This document discusses performance testing for WinFsp. The goal of this performance testing is to discover optimization opportunities for WinFsp and compare its performance to that of NTFS and Dokany.
This performance testing shows that WinFsp has excellent performance in all tested scenarios. It outperforms NTFS in most scenarios (an unfair comparison as NTFS is a disk file system and WinFsp is tested with an in-memory file system). It also outperforms Dokany in all scenarios, often by an order of magnitude.
All testing was performed using a new performance test suite developed as part of WinFsp, called fsbench. Fsbench was developed because it allows the creation of tests that are important to file system developers; for example, it can answer questions of the type: "how long does it take to delete 1000 files" or "how long does it take to list a directory with 10000 files in it".
Fsbench is based on the tlib library, originally from the secfs project. Tlib is usually used to develop regression test suites in C/C++, but can be also used to create performance tests.
Fsbench currently includes the following tests:
Test | Measures performance of | Parameters |
---|---|---|
file_create_test |
CreateFileW(CREATE_NEW) / CloseHandle |
file count |
file_open_test |
CreateFileW(OPEN_EXISTING) / CloseHandle |
file count |
file_overwrite_test |
CreateFileW(CREATE_ALWAYS) / CloseHandle with existing files |
file count |
file_list_test |
FindFirstFileW / FindNextFile / FindClose |
iterations |
file_delete_test |
DeleteFileW |
file count |
file_mkdir_test |
CreateDirectoryW |
file count |
file_rmdir_test |
RemoveDirectoryW |
file count |
rdwr_cc_write_page_test |
WriteFile (1 page; cached) |
iterations |
rdwr_cc_read_page_test |
ReadFile (1 page; cached) |
iterations |
rdwr_nc_write_page_test |
WriteFile (1 page; non-cached) |
iterations |
rdwr_nc_read_page_test |
ReadFile (1 page; non-cached) |
iterations |
rdwr_cc_write_large_test |
WriteFile (16 pages; cached) |
iterations |
rdwr_cc_read_large_test |
ReadFile (16 pages; cached) |
iterations |
rdwr_nc_write_large_test |
WriteFile (16 pages; non-cached) |
iterations |
rdwr_nc_read_large_test |
ReadFile (16 pages; non-cached) |
iterations |
mmap_write_test |
Memory mapped write test |
iterations |
mmap_write_test |
Memory mapped read test |
iterations |
The comparison to NTFS is very important to establish a baseline. It is also very misleading because NTFS is a disk file system and MEMFS (either the WinFsp or Dokany variants) is an in memory file system. The tests will show that MEMFS is faster than NTFS. This should not be taken to mean that we are trying to make the (obvious) claim that an in memory file system is faster than a disk file system, but to show that the approach of writing a file system in user mode is a valid proposition and can be efficient.
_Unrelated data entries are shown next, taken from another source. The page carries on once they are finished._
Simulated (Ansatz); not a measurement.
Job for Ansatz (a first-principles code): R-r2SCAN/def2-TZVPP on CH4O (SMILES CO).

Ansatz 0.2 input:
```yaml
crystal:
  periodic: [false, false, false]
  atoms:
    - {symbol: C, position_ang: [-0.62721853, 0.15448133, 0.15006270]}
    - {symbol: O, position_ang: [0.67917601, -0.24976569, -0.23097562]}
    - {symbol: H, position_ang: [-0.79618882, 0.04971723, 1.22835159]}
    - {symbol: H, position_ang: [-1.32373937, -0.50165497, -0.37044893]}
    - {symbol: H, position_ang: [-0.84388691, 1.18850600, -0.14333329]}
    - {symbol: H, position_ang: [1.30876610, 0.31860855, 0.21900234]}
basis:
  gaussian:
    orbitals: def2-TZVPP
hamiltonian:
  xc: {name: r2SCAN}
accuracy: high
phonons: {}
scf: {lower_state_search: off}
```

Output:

MEMFS is the file system used to test WinFsp and shipped as a sample bundled with the WinFsp installer. MEMFS is a simple in memory file system and as such is very fast under most conditions. This is desirable because our goal with this performance testing is to measure the speed of the WinFsp system components rather the performance of a complex user mode file system. MEMFS has minimal overhead and is ideal for this purpose.
WinFsp/MEMFS can be run in different configurations, which enable or disable WinFsp caching features. The tested configurations were:
-
An infinite FileInfoTimeout, which enables caching of metadata and data.
-
A FileInfoTimeout of 1s (second), which enables caching of metadata but disables caching of data.
-
A FileInfoTimeout of 0, which completely disables caching.
The WinFsp git commit at the time of testing was d804f5674d76f11ea86d14f4bcb1157e6e40e719.
To achieve fairness when comparing Dokany to WinFsp the MEMFS file system has been ported to Dokany. Substantial care was taken to ensure that WinFsp/MEMFS and Dokany/MEMFS perform equally well, so that the performance of the Dokany FSD and user-mode components can be measured and compared accurately.
The Dokany/MEMFS project has its own repository. The project comes without a license, which means that it may not be used for any purpose other than as a reference.
The Dokany version used for testing was 1.0.1. The Dokany/MEMFS git commit was 27a678d7c0d5ee2fb3fb2ecc8e38210857ae941c.
Tests were performed on an idle computer/VM. There was a reboot of both the computer and VM before each file system was tested. Each test was run twice and the smaller time value chosen. The assumption is that even in a seemingly idle desktop system there is some activity which will affect the results; the smaller value is the preferred one to use because it reflects the time when there is less or no other activity.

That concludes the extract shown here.